Researchers from Pennsylvania State University found that Native Americans had a bigger influence in shaping the forests of the eastern United States.
In a new study, the team revealed that the use of fire to manage vegetation affected the forest composition in the region way more than climate change.
"I believe Native Americans were excellent vegetation managers and we can learn a lot from them about how to best manage forests of the U.S." stated.Marc Abrams, a professor of ecology and physiology.
Changing Forest Composition
Abrams, who is one of the authors of the study published in the journal Annals of Forest Science, has been studying the qualities of the forests in the eastern United States. He said that, for the past 2,000 years, the widespread use of fire has caused fire-adapted trees to dominate forests. However, as burning became less frequent, species such as oak and hickory start to be driven out.
To analyze the changes in forest composition, the researchers used the pollen and charcoal fossil records as well as tree-census studies from forests in eastern North American. They also looked at seven forest types in the north and central regions of the eastern United States.

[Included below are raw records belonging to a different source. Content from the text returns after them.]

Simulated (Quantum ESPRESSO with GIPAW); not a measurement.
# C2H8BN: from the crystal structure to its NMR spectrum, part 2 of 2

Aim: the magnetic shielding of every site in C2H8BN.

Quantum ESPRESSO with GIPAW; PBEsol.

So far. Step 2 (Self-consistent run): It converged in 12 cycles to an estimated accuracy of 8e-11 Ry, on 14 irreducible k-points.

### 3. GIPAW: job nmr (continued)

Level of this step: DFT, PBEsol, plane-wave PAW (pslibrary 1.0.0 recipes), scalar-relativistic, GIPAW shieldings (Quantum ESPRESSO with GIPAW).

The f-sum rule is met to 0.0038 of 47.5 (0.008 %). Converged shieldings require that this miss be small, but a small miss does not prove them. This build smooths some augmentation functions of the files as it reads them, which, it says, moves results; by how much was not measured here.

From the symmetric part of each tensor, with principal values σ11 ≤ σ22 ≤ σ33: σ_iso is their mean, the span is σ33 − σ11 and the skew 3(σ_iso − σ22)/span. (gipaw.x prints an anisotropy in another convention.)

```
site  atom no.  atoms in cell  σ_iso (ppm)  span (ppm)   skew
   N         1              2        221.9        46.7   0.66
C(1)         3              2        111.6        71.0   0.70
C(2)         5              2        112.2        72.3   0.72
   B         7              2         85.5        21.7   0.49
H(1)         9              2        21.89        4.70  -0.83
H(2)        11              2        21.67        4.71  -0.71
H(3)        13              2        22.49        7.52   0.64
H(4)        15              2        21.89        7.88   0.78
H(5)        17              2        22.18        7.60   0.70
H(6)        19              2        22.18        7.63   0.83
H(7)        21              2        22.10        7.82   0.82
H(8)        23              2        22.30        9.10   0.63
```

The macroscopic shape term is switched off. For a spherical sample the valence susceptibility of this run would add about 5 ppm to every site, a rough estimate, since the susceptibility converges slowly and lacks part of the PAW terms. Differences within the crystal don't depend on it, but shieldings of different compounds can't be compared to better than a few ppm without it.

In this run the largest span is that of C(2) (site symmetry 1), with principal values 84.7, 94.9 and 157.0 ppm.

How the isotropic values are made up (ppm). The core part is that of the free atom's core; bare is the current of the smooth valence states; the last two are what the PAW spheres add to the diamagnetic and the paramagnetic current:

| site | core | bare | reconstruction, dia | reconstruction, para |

They found that there was a significant decline in beech, pine, hemlock, and larches in the northernmost forests based on the present-day pollen and tree-survey data. Meanwhile, the same records revealed an increase in maple, poplar, ash, oak, and fir.
Forests in the south, on the other hand, saw the domination of oak and pine, while maple and birch lost ground.
The researcher noted, however, that the same could not be said about the condition of forests in the western United States. Because the east gets more precipitation that offsets the warming, the effects of climate change in the region are not as pronounced as in the west where more drought occurs.
Native American Forest Management
The researchers checked the human population data from the region in the last 2,000 years. They reported that after hundreds of years of steady burning, the activity escalated following the increase of population with the arrival of the European settlement. Then, in the 1940s, the use of fire was mostly shut down across the county.
Abrams stated that the study proves that there is something to be learned from Native Americans. They knew that to regrow plants that give them food, they had to burn forest understory regularly.
He noted that there were abrupt shifts from a moderate amount of burning to too much burning and then to almost zero burning in the past 2,000 years.
"Modern forests are dominated by tree species that are increasingly cool-adapted, shade-tolerant, drought-intolerant pyrophobes — trees that are reduced when exposed to repeated forest burning," explained Abrams. "Species such as oak are largely promoted by low-to moderate-level forest fires. Furthermore, this change in forest composition is making eastern forests more vulnerable to future fire and drought."